FIG. 4 depicts an embodiment of the gripper mounted on a robot base. The gripper 402 is in reference to the ‘hand’ of the robot, or the appendage that grasps and clasps on to objects. In this embodiment, the gripper is mounted on a legged robot base 406 with an extending robot arm 400 and features a mechanical wrist 404. A lone actuator may be used to control the compliant gripper to avoid affecting the operations of the other elements of the robot.

FIG. 5 depicts three embodiments of a two-fingered gripper that are found in related art, but none of them exhibit all the features of the present invention. Jaw 500 has no caging, jaw 502 has one degree of freedom passive alignment and no caging. Jaw 504 has one degree of freedom with passive alignment and allows for caging when the jaws are shut, which allows the jaws to grasp on an object and “cage” it without enabling the release of said object. The design in 504 does not exhibit passive alignment out of the plane of the paper, whereas the disclosed gripper 100 of the present disclosure exhibits three degrees of freedom of passive alignment as shown in FIG. 2.

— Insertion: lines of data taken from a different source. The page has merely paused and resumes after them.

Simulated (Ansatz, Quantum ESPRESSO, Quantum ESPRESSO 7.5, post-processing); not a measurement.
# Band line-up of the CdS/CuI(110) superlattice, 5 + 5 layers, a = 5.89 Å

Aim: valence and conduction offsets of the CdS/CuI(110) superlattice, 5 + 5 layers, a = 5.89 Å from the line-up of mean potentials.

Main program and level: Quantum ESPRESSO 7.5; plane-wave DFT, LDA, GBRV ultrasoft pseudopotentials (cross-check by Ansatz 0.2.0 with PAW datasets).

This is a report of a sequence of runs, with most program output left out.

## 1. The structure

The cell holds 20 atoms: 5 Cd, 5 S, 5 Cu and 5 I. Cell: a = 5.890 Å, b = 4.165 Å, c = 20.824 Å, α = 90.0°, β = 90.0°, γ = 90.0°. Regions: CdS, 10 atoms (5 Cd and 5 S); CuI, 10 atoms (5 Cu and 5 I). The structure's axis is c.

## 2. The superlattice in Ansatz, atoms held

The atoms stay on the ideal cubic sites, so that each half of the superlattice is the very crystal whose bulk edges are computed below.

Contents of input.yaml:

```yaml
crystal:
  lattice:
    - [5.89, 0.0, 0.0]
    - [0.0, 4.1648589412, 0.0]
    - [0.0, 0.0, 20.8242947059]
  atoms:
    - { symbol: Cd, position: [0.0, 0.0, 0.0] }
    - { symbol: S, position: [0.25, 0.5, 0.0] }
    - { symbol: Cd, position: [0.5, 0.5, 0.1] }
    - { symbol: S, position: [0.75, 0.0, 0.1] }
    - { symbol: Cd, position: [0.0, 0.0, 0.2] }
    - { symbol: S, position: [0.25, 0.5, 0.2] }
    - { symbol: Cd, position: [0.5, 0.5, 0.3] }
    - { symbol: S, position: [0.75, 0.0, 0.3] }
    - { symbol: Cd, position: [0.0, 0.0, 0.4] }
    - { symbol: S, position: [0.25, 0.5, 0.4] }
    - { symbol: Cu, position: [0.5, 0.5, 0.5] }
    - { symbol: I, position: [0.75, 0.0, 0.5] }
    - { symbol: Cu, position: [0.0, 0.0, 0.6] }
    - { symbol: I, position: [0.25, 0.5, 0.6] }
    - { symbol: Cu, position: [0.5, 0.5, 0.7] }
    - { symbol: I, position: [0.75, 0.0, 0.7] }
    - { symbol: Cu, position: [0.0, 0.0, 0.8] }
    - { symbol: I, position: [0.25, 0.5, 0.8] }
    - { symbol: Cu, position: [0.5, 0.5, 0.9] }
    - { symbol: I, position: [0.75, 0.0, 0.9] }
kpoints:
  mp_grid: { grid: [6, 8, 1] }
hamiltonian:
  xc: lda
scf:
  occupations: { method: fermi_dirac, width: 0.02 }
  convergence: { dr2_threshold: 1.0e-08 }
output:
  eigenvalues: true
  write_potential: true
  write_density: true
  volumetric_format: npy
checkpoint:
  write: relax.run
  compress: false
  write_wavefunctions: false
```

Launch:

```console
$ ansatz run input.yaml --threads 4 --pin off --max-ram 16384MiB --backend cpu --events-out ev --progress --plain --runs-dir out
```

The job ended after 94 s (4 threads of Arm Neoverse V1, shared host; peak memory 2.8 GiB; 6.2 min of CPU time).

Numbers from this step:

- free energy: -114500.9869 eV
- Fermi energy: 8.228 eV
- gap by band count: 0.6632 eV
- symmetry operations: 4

While various embodiments of the disclosed technology have been described above, it should be understood that they have been presented by way of example only, and not of limitation. Likewise, the various diagrams may depict an example architectural or other configuration for the disclosed technology, which is done to aid in understanding the features and functionality that may be included in the disclosed technology. The disclosed technology is not restricted to the illustrated example architectures or configurations, but the desired features may be implemented using a variety of alternative architectures and configurations. Indeed, it will be apparent to one of skill in the art how alternative functional, logical, or physical partitioning and configurations may be implemented to implement the desired features of the technology disclosed herein. Also, a multitude of different constituent module names other than those depicted herein may be applied to the various partitions. Additionally, with regard to flow diagrams, operational descriptions and method claims, the order in which the steps are presented herein shall not mandate that various embodiments be implemented to perform the recited functionality in the same order unless the context dictates otherwise.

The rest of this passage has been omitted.